By Brian Shack, J.D. Candidate

The Texas Department of Criminal Justice recently decided to terminate its long-held practice of accommodating last meal requests of those condemned to die. For their last meals, death-row inmates in the Texas criminal justice system are now limited to those same options as other prisoners. The catalyst for this policy change was Texas’ accommodating Lawrence Brewer’s extravagant last meal request. Days before his execution, Brewer requested a meal that included two chicken-fried steaks with gravy and sliced onions, a triple-patty bacon cheeseburger, a cheese omelet with ground beef, tomatoes, onions, bell peppers and jalapeños, a bowl of fried okra with ketchup; one pound of barbecued meat, one half a loaf of white bread, three fajitas, a pizza, one pint of Ice Cream, a slab of peanut-butter fudge with crushed peanuts, and three root beers.[1] Facing the impending confirmation of his mortality, Brewer left his requested fare untouched.

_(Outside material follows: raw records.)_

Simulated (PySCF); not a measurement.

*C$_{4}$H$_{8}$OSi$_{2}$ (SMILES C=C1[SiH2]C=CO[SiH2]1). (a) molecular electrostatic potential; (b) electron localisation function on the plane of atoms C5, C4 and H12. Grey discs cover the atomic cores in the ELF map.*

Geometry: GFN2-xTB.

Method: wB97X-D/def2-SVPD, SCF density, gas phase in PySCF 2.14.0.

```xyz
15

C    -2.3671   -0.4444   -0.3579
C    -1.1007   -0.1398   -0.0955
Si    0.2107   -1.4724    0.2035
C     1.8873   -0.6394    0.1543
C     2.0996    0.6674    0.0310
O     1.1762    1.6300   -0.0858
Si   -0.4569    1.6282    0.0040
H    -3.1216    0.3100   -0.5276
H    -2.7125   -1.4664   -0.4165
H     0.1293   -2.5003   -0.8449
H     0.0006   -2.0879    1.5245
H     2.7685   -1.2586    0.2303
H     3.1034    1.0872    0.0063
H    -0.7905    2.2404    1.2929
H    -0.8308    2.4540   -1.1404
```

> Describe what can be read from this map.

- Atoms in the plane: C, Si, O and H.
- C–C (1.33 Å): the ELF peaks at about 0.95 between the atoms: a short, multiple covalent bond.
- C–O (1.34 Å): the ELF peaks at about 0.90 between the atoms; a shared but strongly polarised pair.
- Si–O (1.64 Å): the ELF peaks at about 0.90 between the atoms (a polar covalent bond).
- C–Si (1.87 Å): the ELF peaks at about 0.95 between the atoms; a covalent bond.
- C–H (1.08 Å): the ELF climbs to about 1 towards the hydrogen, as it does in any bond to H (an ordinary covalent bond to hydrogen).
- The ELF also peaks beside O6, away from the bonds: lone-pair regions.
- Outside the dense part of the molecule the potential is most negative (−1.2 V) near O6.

For now, Brewer, the white supremacist who horrifically murdered a black man dragging him along a bumpy road with a truck, will have been the last inmate in the Texas criminal justice system to receive a special last meal. After Brewer’s execution, a phone call and letter from Texas State Senator John Whitmire prompted Brad Livingston, the Executive Director of the Texas Department of Criminal Justice,  to terminate Texas’ decades old policy of offering the condemned a special last meal.[2] Whitemire’s criticism of the old policy was based on principle, not fiscal responsibility.[3] Whitmore questioned why the condemned should be treated as a “celebrity” in the hours leading up to their death. Notwithstanding Whitemire’s hyperbolic comparison of Brewer to a celebrity, the gist of the question remains valid. Why should tax-payers afford special last meals for those it deems unworthy of life?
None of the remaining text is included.